The first RIR has run out only 10 weeks after IANA ran out.

http://www.apnic.net/community/ipv4-exhaustion/graphical-information shows one /8 left. That means they have effectively run out of IPv4 addresses as all ISPs can now get is a single last block of 1024, which for most will be next to useless. No more "normal" allocations.

This is pretty major. There are several steps to running out of IPv4 with the first being IANA in February. The next step is RIRs running out which has now started, and then after that LIRs (ISPs) running out.

APNIC running out means that no ISP can now get any normal allocations in the APNIC region. It means that ISPs will be forced to do nasty things with IPv4 NAT and make use of IPv6. We can expect the use of IPv6 only web sites and other services aimed initially at local markets where IPv6 users can access them.

When there are any significant places on the Internet that are IPv6 only (and not just www.loopsofzen.co.uk) we can finally address the head in the sand ISPs that say "We have plenty of IPv4s left". People like Virgin who seem to think it is not important for their customers to access IPv6 endpoints in the Internet will have to wake up!

It matters not how many of those old legacy IPv4 addresses you have if there are parts of the Internet you cannot reach using IPv4!!!



  1. I'm still shocked at how behind a lot of equipment vendors are with IPv6. it seems everybody except for the larger router vendors and especially Juniper with their great SSG firewalls just have not bothered.

    For companies supposed to be industry leaders, some of them have just shameful v6 functionality.

  2. It will be interesting to see how quickly APNIC ISPs allocate their remaining addresses. Presumably they have allocations that cover a few months of usage at current rates. If they now tighten up, those allocations could last for some time. As they do this, the IPv4 service will of course get worse.

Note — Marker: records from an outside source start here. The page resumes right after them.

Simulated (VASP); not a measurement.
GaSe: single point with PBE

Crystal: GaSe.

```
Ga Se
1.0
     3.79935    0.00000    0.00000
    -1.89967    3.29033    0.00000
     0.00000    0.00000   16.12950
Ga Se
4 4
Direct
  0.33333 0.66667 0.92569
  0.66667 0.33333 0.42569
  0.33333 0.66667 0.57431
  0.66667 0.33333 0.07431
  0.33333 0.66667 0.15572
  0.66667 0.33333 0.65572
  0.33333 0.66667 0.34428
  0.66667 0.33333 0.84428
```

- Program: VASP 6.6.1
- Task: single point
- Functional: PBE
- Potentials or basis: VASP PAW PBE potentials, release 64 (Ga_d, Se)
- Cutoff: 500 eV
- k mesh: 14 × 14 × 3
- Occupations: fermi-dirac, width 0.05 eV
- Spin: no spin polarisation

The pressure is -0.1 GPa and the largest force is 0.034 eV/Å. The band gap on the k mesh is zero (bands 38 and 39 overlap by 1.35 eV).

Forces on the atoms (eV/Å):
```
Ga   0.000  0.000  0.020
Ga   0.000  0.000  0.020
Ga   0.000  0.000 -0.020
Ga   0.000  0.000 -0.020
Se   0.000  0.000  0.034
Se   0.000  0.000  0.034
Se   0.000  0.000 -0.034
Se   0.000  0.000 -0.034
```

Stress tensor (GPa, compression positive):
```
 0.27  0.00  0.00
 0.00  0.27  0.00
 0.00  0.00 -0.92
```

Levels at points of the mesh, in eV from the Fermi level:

    Presumably you conserve IPv4 addresses by doing NAT. DSL subscribers get a routable IPv6 address and a NAT IPv4 address. Meanwhile, hosting customers get a routable IPv6 address and a shared reverse proxy that does IPv4.

    I'd actually rather people just switched to IPv6, and we got all the pain over with in one go. The reality is that this won't happen for some time. APNIC may have run out of IPv4 addresses, but loopsofzen will be unusual for quite some time, I think.

  3. Revk I dont buy this been a disaster for websites, websites have for many years ran fine sharing ip's as the most popular web server in existance apache supports vhosts which can share ip's just fine and even works like this on SSL now. The problem will first be felt on end user connections where the norm is one end user one ip. So if anyone starts a ipv6 only site soon it will be out of choice probably to make a point rather than necessity. Plus this shortage at the top of chain will take some time to filter down. Whats not helping the situation is I dont know of a single router that natively supports ipv6, which means people cant even expirement with it.

  4. Well, the norm is also one IP per virtual machine too.
    It will impact things sooner rather than later...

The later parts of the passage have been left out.